How To Grow Your Own Money Plant
The Silence Of Growing Things
Anyone that has spent more than approximately 45 minutes in my company since February will know how totally and utterly in love I am with the little guy pictured above. And no, I’m not talking about the charming ceramic cat, but instead about the adorable plant that he is also eyeing up.
I have a feeling that my father-in-law will be head over heels that two of his gifts to John and I have become photograph-worthy objects in my life. The never-sleeping and all-seeing earthenware cat brings me great joy, always beaming from behind his beautiful markings but never revealing anything more.
However, the money plant has brought me a different type of thrill.
I’ll be honest, when we were gifted the original plant, I was horrified. I cannot and will not be able to keep this poor thing alive, I thought to myself. Even within it’s first year in our care, I believe I watered it approximately twice (both times when father-in-law made surprise visits… to check up on us or the plant I will never know) as well as being traumatically dragged right out of it’s pot in a bizarre vacuuming incident, clinging on by the very tips of its roots for dear life.

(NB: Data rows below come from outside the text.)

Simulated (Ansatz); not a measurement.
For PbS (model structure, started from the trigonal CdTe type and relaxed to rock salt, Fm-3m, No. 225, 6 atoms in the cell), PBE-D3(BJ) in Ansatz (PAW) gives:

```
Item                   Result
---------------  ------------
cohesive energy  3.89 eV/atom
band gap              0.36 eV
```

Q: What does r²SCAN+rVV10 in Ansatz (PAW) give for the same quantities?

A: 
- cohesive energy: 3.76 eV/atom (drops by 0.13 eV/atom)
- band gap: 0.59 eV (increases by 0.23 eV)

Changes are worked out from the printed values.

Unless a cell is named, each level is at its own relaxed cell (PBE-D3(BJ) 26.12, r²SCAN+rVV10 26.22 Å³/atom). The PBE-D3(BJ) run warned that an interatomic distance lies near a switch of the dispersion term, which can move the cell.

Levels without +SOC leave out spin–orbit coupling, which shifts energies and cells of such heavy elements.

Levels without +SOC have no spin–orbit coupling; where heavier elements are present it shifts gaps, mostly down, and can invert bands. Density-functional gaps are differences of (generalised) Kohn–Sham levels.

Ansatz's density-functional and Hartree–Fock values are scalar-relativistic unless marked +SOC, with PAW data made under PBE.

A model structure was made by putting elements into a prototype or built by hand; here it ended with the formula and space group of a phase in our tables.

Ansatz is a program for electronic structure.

And would you know, it survived.
Now, I don’t know if it has been the influence of Cornwall’s tropical flora, or if the subliminal messages of plant-growing-satisfaction from visits to the Hersey family house finally rooted somewhere in my mind, but in February this year I decided to give it a go.
Let me explain - the gifted plant, which now lives happily in the corner of my kitchen in a new unbroken pot, isn’t on it’s own. In fact, it has a whole family of sibling plants living in Birmingham no less. After years of dedication, encouragement and most importantly patience, Father Hersey now has an eclectic collection of associated, yet beautifully unique money plants.
It is so, unbelievably true that the earth has music for those who listen.
Suddenly, this fear inducing living thing that I was doing my best to not even wave a finger near was catching my eye. If you haven’t had the luck of meeting a jade plant yet, then let me tell you a little bit about them.
This endearing creature, also known as the lucky plant, money tree or even friendship tree, is grown indoors and grows like a miniature tree. Whilst they are sensitive in some ways, the money plant is extremely hardy if you water it correctly and allow plenty of light to reach it. With thick rubbery oval shaped leaves, you can expect to see a shiny palette of green with the occasional red colouring delicately applied by natures brush.
And now the fun bit – how did I grow my own jade plant?
I have heard various versions of how to propagate succulents, which I am sure would be applied similarly in this case, by placing a single leaf from your larger plant on a bed of soil. However, following quite precise instructions, I instead took a cutting from the tough-survivor of approximately 4cm in length and placed it in a very small vessel (think shot glass size) of water.
With two leaves bobbing above and away from the water and its branch soaking itself happily in the new home, I was excited.
Two weeks passed. Nothing.
One month passed. Nothing.
Six weeks. You guessed it. Nothing.
Now, at this point I was almost ready to give up and accept my non-green-fingered-fate, but for some reason, I just didn’t. No explanation. I just changed the water, which I did once a week, and left it alone to mourn its inevitable death.
Two months. A root appeared.
I don’t know if those that had to spend time with me were happy that my efforts hadn’t been wasted and my heartache spared, or were rather horrified that the seemingly imminent departure would have rather spared their poor ears. Needless to say though, I was stoked.
Trying my best not to damage what you would have thought was my new born child, I decided to sit back and let nature do its thing, because it seemed like it was already doing a pretty good job without me. I continued to change the water weekly and enjoy the daily transformation that this little miracle was performing.
After another month or so, when the root had reached about 3cm in length, I potted the little guy in a small terracotta pot. It is important at this stage to position in a pot that has a hole in the bottom for easy drainage when watering.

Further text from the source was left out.